Price Decries Giveaway to Executive Branch
Says Line Item Veto is about Power, not Fiscal Discipline

Washington, D.C. -  Rep. David Price (NC-04) took to the House floor today to urge his colleagues to reject the legislative line item veto, which would give the President broad discretion to accept or reject the fiscal priorities of Congress as he sees fit. The North Carolina Democrat said the bill, which passed the House, had less to do with fiscal restraint than with relinquishing powers to the executive branch. His remarks, as prepared, are included below.

Remarks on H.R. 4890, the Legislative Line-Item Veto Act


Mr. Speaker, all this posturing about fiscal responsibility is nothing more than a sideshow.

This legislation is not about fiscal responsibility. Look no further than the Republican Estate Tax bill, also on this floor today. Putting us nearly a trillion dollars further in debt over the next 15 years for the sake of a few of our country’s wealthiest families is evidence enough of where the priorities of the Bush administration and Republican congressional leadership lie.

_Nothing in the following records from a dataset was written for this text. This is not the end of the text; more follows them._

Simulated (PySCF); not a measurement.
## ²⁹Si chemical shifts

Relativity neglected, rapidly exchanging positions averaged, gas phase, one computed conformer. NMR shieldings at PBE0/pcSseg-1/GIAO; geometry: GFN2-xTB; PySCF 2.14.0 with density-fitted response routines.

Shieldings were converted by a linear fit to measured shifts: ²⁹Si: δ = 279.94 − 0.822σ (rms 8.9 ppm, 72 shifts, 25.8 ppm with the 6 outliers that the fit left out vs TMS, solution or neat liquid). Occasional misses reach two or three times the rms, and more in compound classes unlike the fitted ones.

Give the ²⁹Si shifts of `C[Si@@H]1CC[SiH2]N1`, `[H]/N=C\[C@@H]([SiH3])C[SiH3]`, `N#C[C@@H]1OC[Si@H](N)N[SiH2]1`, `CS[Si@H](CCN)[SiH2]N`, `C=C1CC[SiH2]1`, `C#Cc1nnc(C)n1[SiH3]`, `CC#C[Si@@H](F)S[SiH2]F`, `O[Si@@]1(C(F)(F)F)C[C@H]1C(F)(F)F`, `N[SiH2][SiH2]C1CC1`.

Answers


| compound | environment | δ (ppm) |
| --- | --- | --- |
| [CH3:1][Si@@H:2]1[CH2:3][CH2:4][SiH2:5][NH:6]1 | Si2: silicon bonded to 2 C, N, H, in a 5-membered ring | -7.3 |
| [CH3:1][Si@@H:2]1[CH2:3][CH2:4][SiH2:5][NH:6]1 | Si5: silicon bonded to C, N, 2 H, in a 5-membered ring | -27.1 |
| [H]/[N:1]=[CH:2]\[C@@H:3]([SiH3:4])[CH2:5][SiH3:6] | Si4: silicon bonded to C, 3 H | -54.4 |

In fact, the line-item veto has very little to do with budgeting at all. It has everything to do with power—Presidential power.

Like many of my colleagues, I have been open to some forms of expedited rescission in the past. In the early nineties, I voted for two such bills as alternatives to a full-fledged line-item veto. I returned to Congress not long after the 1996 enhanced rescission bill was signed into law, before it was ruled unconstitutional. Despite the fact that President Clinton used his new powers sparingly, the conversations I had with administration officials to ensure that my funding priorities would not be threatened gave me a sobering glimpse of how our appropriations process might work in the future.

Since then, the shift of constitutional power from Congress to the Executive Branch has greatly accelerated. As congressional scholars Tom Mann and Norm Ornstein observe, the Republican Congress under the administration of George W. Bush has featured “a general obeisance to presidential initiative, and passivity in the face of presidential power.” This bill would tilt the balance of power even further in the direction of the White House.

This isn’t just a rhetorical concern. Specific provisions of this legislation would give the President inordinate control over the appropriations process:

First of all, this isn’t even a “line” item veto bill—it’s a multiple-line, multiple-item veto bill. It would allow the President to cherry-pick from among a wide range of provisions—authorization or appropriations, discretionary or mandatory—and package them together in whatever way he saw fit, requiring Congress to vote up or down on the entire package. Imagine the possibilities: A critical healthcare program could be packaged together with several unpopular earmarks…Or Congress could be forced to vote individually on every earmark that some mid-level OMB staffer decides doesn’t pass his litmus test.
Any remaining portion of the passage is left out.